I'll give you my quick and dirty understanding, divided up in a few broad sections - housing crisis, mortgage crisis, investment banking. But FIRST, what it means for you. If you want a good media commentator on this, read Paul Krugman's columns in the NY Times. He's a giant in the economics world, he can write, and trade and economic crises are his particular specialty.
What it means for you
1) Businesses that depend on the housing industry are screwed. Businesses that need access to easy money or borrowed capital are hosed. Businesses that depend on importing stuff from the rest of the world are f*ck*d. Businesses that work on a cash basis, or who make stuff for export, are generally better off.
2) Rent, don't buy, until house prices reach a level where you could move out, then pay the mortgage by renting to someone else.
3) Avoid personal debt - credit cards, etc - like the plague.
Topic 1: Housing Prices
1) You can do two things with a house: you can rent it or live in it (and "pay rent to yourself" at the same time that you're buying the underlying asset).
2) The price of housing has been going up, partly because of low interest rates (so carrying a mortgage is easier) and low energy costs (so heating, power, and transportation are cheap, in turn partly caused by an overvalued USD.)
3) The other part is speculation, since, with low interest rates, housing became a "good investment" rather than a "place to live". Since the late 90's, people have been treating their houses as their retirement funds (!!!)

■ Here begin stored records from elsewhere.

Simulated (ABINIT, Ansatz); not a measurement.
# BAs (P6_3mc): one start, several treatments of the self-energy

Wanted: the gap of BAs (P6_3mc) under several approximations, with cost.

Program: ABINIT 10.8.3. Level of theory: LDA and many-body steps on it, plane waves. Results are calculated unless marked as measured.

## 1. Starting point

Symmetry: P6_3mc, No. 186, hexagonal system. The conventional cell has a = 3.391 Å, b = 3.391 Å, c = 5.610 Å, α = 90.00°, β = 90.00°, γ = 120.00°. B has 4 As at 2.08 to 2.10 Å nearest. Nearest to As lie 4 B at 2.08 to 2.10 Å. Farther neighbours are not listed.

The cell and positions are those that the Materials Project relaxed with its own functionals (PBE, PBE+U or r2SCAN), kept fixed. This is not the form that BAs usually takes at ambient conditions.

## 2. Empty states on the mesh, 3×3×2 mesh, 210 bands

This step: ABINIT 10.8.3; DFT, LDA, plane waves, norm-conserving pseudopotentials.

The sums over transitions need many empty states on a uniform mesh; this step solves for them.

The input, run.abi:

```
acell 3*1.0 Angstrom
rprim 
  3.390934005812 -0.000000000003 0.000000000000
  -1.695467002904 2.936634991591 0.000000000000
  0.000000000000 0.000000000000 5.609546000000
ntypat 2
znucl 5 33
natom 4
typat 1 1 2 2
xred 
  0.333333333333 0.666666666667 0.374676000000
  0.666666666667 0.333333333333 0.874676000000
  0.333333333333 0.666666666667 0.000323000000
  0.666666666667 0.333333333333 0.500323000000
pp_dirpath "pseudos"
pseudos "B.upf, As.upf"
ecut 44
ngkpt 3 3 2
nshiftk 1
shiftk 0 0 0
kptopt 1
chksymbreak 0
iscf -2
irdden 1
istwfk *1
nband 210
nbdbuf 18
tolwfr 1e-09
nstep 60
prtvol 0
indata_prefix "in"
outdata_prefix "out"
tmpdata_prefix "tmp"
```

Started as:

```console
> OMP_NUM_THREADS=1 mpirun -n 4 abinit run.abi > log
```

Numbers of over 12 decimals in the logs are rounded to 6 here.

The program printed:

4) This cycle where low costs beget speculation, which begets more speculation, ratchets prices upwards.
5) Nationally, prices are now between 100% and 80% more than what would be supported by the prevailing local rental rate (historically, about 20x annual rent for an equivalent dwelling).
6) We no longer have the upwards pressure of low interest and energy costs causing the ratchet upwards, so the market is "correcting" itself.
Topic 2: Mortgage Crisis
1) Most people don't pay for real estate with cash. They take out a loan with a bank.
2) Rather than holding the mortgage, banks then packaged up mortgages and sold some of them as bonds, getting the value of their principal back and enabling them to make more loans, make more money, etc. They also keep some.
3) As the price of houses goes down, people are defaulting/being foreclosed on. This drives the value of the bond downwards, because the interest is no longer being paid AND the underlying asset can't be liquidated at nearly the price that it was "booked" at.
4) Nobody knows where the housing market's going to crater, so this uncertainty is being priced into the bonds, because no one wants to be the idiot who bought into a falling market and lost their shirt before lunch.
5) Accounting rules ("mark to market") state that the value of these bonds is the CURRENT selling price. So companies owning these bonds (including the depository banks themselves) are suddenly worth a whole lot less than they thought they were.
6) These rules also forced the Treasury to re-nationalize Freddie and Fannie. If Freddie or Fannie went under, they'd have to liquidate their assets, pushing a huge amount of bonds on the market, driving the price further down (since there's no ready money available to buy them up) and screwing everyone with any exposure to the market, even 2nd or 3rd hand (you own part of A, who owns part of B, who owns part of C ... if C goes under, A and B are screwed too).
7) In the example above, A, B, and C are all screwed because financial co's are "highly leveraged" - they owe and are owed a high multiple of what they hold in ready cash. So a small dip can turn into a major crisis, by wiping out the ready cash. (ie, if you have $1 in your pocket, are owed $10, and owe $10, you're a bank. If what you are owed is now worth $8.99, but you still owe $10, you're totally wiped out. This is why loan sharks are such happy-go-lucky, forgiving, genuinely nice people.)
Topic 3: Investment Banks
1) Investment banks (Bear Stearns, Merrill Lynch, Lehman etc) are regulated really differently than depository banks.
2) Investment banks have been chasing higher returns by betting the firm's money as well as the clients'.
3) When the value of the firm's assets drops, the value of the firm drops, and Merrill, Bear, Lehman were all caught in that kind of collapse. A public i-bank can't live for long with falling stock prices, because they'll lose all their clients, who have no desire to get screwed.
4) This is complicated by "counterparty risk" - if A makes a trade with B, and B goes under while the trade is pending, A might be screwed. That's why the treasury is involved, to make sure that the counterparties (and therefore the entire system) don't get screwed.
5) Like in 7) above, i-banks are highly leveraged. They're even more highly leveraged than depository banks. So they're extra-sensitive to (relatively) small fluctuations in the value of their assets.
Hope that this makes things a little easier to understand! It's tough. I suffered through 2 years of this stuff in b-school, and it's still tough to piece out.